The biggest drawback of heart rate is that there can be a significant delay between effort increase and increased heart rate. The delay can be particularly troublesome as you run into uphills. Wrist-based heart rate monitors are also known to be unreliable, and prone to lock on to your cadence.
Power meters have been a staple in cycling for a long time. When it comes to running, however, they have yet to gain mainstream adoption. There are several reasons for this, but the most important one is the fact that it is difficult to measure running power accurately.
However, a few signs currently indicate that running power might be gaining traction. Sport watch brands Polar and Garmin have both implemented power estimation in their recent gadgets. The foot pod power meters from Stryd can also be spotted frequently on the shoes of runners.
In theory, power should be a very efficient way to monitor your effort levels. Based on a power output test, you generate power zones to guide your training. Unlike pace and, to a certain extent, heart rate, power will help you adjust your effort when running up and downhills. Whereas heart rate has some delay, power is calculated instantly, so it works better in undulating terrain. Some power meters also account for wind resistance in their calculations, which makes it even more useful.
>> Further reading: Understanding Running Power: The Next Big Thing in Running Training?
I have tracked running power with my Garmin Fenix 5S and HRM-Run chest strap for more than a year now. The readings are usually consistent across laps and runs. However, the number of times I’ve seen significant differences in measured power output between even effort intervals makes me wary of relying on the measure. I do not have personal experiences with other running power meters.
When it comes to measuring the effort during a hard workout accurately, lactate testing is the gold standard. When we run, our body produces lactate. The harder we run, the more lactate will flow through our bloodstream.
To measure lactate levels, you use a lactate meter. Immediately after an interval, you prick your finger to draw some blood. The lactate meter will then promptly calculate your blood lactate level.
Running Training Intensity Designations
As already mentioned, there are many frameworks for determining training pace and intensity. In practice, you can combine a couple and present an argument for running at any given tempo. As with most things in running, what is important here is that you consistently, and over time, stick to certain principles in your training.
The following is not an exhaustive listing of the various terms used in training by runners everywhere. Instead, it is the set of running training intensity designations I have based my running around the past few years. Based on the theories of Jack Daniels and Pete Pfitzinger, I have improved immensely as a runner by keeping my running within these intensity zones.
Separating recovery from easy running has been essential for my progress as a runner. I also believe it has helped me steer clear of significant injury problems.
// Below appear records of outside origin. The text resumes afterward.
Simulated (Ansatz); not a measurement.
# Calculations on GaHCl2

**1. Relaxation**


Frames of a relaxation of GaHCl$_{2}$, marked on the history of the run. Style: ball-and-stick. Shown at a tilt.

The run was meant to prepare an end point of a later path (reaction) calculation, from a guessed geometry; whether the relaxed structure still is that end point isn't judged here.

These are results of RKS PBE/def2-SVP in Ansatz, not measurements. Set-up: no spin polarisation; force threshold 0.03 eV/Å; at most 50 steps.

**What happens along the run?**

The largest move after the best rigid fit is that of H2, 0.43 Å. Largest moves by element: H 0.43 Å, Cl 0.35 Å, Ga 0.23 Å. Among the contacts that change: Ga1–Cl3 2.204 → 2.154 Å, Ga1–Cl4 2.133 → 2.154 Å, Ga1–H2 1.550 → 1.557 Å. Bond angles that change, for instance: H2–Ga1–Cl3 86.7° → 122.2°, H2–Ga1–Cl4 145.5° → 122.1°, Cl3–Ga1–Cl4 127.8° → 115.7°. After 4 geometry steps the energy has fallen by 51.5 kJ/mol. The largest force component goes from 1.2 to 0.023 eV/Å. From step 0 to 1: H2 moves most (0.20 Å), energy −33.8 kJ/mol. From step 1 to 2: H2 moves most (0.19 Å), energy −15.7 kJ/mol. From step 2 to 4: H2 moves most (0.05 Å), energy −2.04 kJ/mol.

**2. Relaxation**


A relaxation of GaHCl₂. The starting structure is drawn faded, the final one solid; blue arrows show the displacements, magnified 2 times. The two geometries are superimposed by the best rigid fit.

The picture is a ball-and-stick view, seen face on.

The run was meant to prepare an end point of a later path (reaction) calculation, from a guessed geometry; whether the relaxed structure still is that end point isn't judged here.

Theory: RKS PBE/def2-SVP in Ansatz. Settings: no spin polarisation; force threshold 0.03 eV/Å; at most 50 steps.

The primary purpose of the recovery run is, as the name indicates, to promote recovery. Used after a hard workout and when you feel particularly beat up, the only thing that matters is to get your legs going, slowly. In terms of effort, it should be just one notch up from a brisk walk.
Beware, though, that because you are often exhausted when doing a recovery run, they will rarely feel that easy. Average heart rate for these runs should be around 70% of your max heart rate.
>> Further reading: Recovery Run — The Forgotten Running Intensity
Increasing aerobic capacity is probably the quickest way to improve for all but the most experienced runners. Enhanced aerobic capacity will help you shift your pace-duration curve, as illustrated above. Once your body gets used to regular running, it can handle a significant amount of running at this intensity.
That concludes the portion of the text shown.